The importance of reading long, difficult, serious books
I’m finally taking the plunge and getting an e-book reader, either a Sony Reader or a Kindle. My birthday is next month and I’m asking my family to contribute funds toward the cause. On a regular basis I read so very many things in electronic format, both for my professional writing activities and for my personal daily diet of articles, essays, blog posts, etc., that the ability to unchain myself from the laptop and do some of this reading in a more user-friendly format — nicer on the eye, more accessible in the moment (sitting in a doctor’s waiting room, for example); in a more traditional book-ish manner, that is — will be a blessing of biblical proportions.
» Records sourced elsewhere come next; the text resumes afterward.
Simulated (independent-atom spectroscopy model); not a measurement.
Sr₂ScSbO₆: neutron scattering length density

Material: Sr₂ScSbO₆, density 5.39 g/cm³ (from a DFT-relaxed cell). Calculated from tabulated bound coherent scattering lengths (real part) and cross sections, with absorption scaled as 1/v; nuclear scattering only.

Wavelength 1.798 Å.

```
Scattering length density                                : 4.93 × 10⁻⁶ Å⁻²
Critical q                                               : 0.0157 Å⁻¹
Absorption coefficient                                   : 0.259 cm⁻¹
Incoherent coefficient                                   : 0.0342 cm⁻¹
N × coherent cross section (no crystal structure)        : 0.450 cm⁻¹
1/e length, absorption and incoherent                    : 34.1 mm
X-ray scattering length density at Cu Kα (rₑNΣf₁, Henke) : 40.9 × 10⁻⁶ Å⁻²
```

That said, I still agree so very passionately with the following words from law professor and best-selling author Stephen L. Carter, whose full essay you really must read (see the link after the excerpt):
Books are essential to democracy. Not literacy, although literacy is important. Not reading, although reading is wonderful. But books themselves, the actual physical volumes on the shelves of libraries and stores and homes, send a message through their very existence. In a world in which most things seem ephemeral, books imply permanence: that there exist ideas and thoughts of sufficient weight that they are worth preserving in a physical form that is expensive to produce and takes up space. And a book, once out there, cannot be recalled. The author who changes his mind cannot just take down the page.
….A book matches perfectly the ideal of reflection.The tougher the text, the more reflective we must be in absorbing it. This suggests the importance of reading books that are difficult. Long books. Hard books. Books with which we have to struggle. The hard work of serious reading mirrors the hard work of serious governing — and, in a democracy, governing is a responsibility all citizens share. And if we are willing to work our way through difficult texts, we are far more likely to be willing to work our way through our opponents’ difficult ideas. An important lesson of serious reading is that ideas need not be correct to be important.
….Indeed, we might say that democracy in its modern form emerged from the idea of written-ness. Absent the codex [the ancestor of what we think of as the book], ideas would still be the province of a privileged priesthood. The Internet, by hypothesis, will spread ideas to everyone. But if the form of presentation no longer signals permanence and eternity, if we are no longer encouraged to work our way through difficult texts, then we will likely see the decline of democracy and the rise of something else.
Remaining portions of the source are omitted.